Observe customers 5 & 10 are non-repeat buyers, whereas 1413 and 46 are frequent buyers.

Expected Number of Purchases#

Let’s plot each customer’s expected number of purchases over the next \(90\) time periods:

time_periods = 90

expected_purchases_over_time = xr.concat(
    objs=[
        pnbd_full.expected_purchases(
            data=rfm_sample,
            future_t=t,
        )
        for t in progress_bar(range(time_periods))
    ],
    dim="t",
).transpose(..., "t")
100.00% [90/90 00:11<00:00]
_, axes = plt.subplots(
    nrows=len(example_customer_ids),
    ncols=1,
    figsize=(12, 14),
    sharex=True,
    sharey=True,
    layout="constrained",
)

axes = axes.flatten()

for i, customer_id in enumerate(example_customer_ids):
    ax = axes[i]
    customer_expected_purchases = expected_purchases_over_time.sel(
        customer_id=customer_id
    )
    az.plot_hdi(
        range(time_periods),
        customer_expected_purchases,
        hdi_prob=0.94,
        color="C0",
        fill_kwargs={"alpha": 0.3, "label": "$94 \\%$ HDI"},
        ax=ax,
    )
    az.plot_hdi(
        range(time_periods),
        customer_expected_purchases,
        hdi_prob=0.5,
        color="C0",
        fill_kwargs={"alpha": 0.5, "label": "$50 \\%$ HDI"},
        ax=ax,
    )
    ax.plot(
        range(time_periods),
        customer_expected_purchases.mean(dim=("chain", "draw")),
        color="C0",
        label="posterior mean",
    )
    ax.legend(loc="upper left")
    ax.set(title=f"Customer {customer_id}", xlabel="t", ylabel="# of purchases")

axes[-1].set(xlabel="t")
plt.gcf().suptitle("Expected Number of Purchases", fontsize=18, fontweight="bold");
../../_images/e111cfa5ab6f795cf4920af1602777b51d10cb184f65c4cbb69dd60965ebe534.png

Note the HDI prediction intervals are only available if the model is fit with full posteriors.

Observe the large number of purchases expected from the frequent buyers (Customers 46 and 1413) whereas little or no future activity is expected of the remaining customers.

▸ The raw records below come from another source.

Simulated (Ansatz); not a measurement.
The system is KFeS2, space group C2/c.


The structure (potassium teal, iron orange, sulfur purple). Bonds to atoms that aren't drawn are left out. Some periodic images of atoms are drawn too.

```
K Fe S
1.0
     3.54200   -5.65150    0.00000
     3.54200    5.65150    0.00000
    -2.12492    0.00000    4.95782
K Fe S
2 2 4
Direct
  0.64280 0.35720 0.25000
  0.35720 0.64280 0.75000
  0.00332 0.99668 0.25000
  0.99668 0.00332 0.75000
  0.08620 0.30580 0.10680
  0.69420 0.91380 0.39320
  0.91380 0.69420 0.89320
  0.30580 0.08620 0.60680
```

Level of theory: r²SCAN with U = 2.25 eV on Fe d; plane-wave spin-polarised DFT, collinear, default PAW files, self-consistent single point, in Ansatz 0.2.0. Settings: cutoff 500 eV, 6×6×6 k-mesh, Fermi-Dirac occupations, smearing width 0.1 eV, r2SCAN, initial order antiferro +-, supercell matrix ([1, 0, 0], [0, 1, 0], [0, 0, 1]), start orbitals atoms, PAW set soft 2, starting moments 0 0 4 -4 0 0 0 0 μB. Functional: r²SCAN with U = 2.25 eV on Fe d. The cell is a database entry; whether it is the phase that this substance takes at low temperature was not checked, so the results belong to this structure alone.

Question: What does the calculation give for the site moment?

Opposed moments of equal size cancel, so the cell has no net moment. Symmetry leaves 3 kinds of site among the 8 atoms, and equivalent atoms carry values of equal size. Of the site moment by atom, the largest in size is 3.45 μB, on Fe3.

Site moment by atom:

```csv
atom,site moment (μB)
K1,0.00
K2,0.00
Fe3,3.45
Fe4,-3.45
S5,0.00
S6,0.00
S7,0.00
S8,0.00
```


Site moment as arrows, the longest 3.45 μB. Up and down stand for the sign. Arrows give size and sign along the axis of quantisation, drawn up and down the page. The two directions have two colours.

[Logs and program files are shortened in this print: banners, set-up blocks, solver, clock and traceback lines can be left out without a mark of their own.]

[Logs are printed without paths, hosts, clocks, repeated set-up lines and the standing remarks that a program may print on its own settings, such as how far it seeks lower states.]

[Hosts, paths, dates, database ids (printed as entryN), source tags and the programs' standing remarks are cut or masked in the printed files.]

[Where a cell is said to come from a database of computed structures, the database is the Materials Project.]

Expected Probability Alive#

Let’s check the probability our customers are still alive and compare against the MAP results.

_, axes = plt.subplots(
    nrows=3,
    ncols=2,
    figsize=(12, 14),
    layout="constrained",
)

axes = axes.flatten()

for i, customer_id in enumerate(example_customer_ids):
    ax = axes[i]
    demz_alive = pnbd_full.expected_probability_alive(
                rfm_sample,
                future_t=0,
            ).sel(customer_id=customer_id)
    map_alive = pnbd_map.expected_probability_alive(rfm_sample, future_t=0).sel(customer_id=customer_id)

    az.plot_density(demz_alive, hdi_prob=1, colors="C1", shade=0.3, bw=0.005, ax=ax)
    ax.axvline(x=map_alive, color="C3", linestyle="--", label='MAP')
    ax.legend(loc="upper right")
    ax.set(title=f"Customer {customer_id}", xlabel="Probability Alive", ylabel="Posterior Density")

plt.gcf().suptitle(
    "Expected Probability Alive", fontsize=18, fontweight="bold"
);
../../_images/b88247d7016af83d6296896b34841bbf27bef218fb5b5c6d399cb46e6719e338.png

Customer 1413 has a rather low alive probability despite being a frequent purchaser. This would be a good example of a customer to target with a special offer for retention.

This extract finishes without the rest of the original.